Only going to be here for a little butt. At the other library. The last one started sounding like a K-Mart. A librarian got on the PA telling the mob of kids I had not noticed forming in the place to go to a certain room. Didn’t catch the details but the place had a party atmosphere that i didn’t find conducive to talking about cunt and thinking about fleshing out the rest of that story. Just another note, though: I never knew another word of it until the Pia Zadora incident, when “pussy” first came across to me as being a synonym for that. Except I didn’t quite get that. I thought the woman was generally being called “pussy” like a hip individual might be called a “cat”. “Nice pussy” was the expression, one which gained worldwide acclaim after a certain presidential candidate might have used such terms. But it was the whispered way the word “cunt” was uttered, as if respectfully, almost churchly. No one wanted to say it too loud, like we were cursing in church. I may have interpreted it as being a gesture of deference to the girls on the bus, except that they didn’t care. For the longest time the word was a respectful one to me. Later I would learn it to be the worst thing you could call a woman, at least in the U.S., while in other countries the word is bandied about like “jerk”.
TAKE ME TO CHURCH!
Always remember a high school friend who swore he did not know the toilet was called the toilet until he was in high school. Until then he thought it was called “The Throne.”
Page 61 of Walter Dean Myers’ Antarctica, Journeys to the South Pole is itself subtitled “The Discovery Expedition”. A previous reader had dog-eared this page, making it seem that it must contain meritorious content. The dog-eared page happens to introduce the subject of dogs in the Antarctic, and commences an overview of what Myers described as an “interesting” chapter by Sir Leopold M’Clintock from The Antarctic Manual. The chapter is about how the author had found that dogs moved heavier loads ad much as 25% faster than men would, with no need to stop and rest. Published in 1901 I guess that gives some insight into the state of antarctic canine research.

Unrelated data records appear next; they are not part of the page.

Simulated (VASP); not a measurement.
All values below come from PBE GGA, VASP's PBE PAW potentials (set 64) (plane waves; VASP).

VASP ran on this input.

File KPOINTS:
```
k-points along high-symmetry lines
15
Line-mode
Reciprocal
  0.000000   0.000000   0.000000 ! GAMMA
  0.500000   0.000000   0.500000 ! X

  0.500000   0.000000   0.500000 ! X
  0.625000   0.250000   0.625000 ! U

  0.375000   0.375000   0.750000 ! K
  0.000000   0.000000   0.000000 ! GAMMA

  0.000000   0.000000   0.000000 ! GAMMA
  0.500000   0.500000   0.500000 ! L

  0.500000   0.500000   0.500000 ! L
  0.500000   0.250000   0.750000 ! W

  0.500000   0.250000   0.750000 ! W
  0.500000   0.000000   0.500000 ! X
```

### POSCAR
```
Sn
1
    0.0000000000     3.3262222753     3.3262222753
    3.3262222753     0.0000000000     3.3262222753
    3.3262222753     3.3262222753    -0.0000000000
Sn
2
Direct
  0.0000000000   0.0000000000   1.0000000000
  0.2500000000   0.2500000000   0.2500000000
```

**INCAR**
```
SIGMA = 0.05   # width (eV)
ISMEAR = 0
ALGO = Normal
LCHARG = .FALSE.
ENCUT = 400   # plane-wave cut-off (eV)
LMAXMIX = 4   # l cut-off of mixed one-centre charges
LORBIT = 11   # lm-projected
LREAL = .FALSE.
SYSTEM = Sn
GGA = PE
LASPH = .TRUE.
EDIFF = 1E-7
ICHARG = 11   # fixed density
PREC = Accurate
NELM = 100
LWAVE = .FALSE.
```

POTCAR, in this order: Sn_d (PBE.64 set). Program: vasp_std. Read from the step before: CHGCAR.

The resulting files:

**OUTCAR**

In the mid-1990s I endeavored to get a cruise ship to the end of the world, this at a time before passenger cruises to Antarctica became something of a trifling distraction for the monied class. At the time cruises did not seem especially expensive — lest I would not have bee considering one. But like anything interesting it becomes a fashion, too many people start going there, and the next you know it’s like Portland, Maine, becoming the next Hamptons.
Long ago I was in touch with someone in Antarctica. He sent photos of the continents only payphones, at McMurdo Station. He was an acquaintance of a globetrotting woman I thought I was was dating at the time. Good times. I get out of her.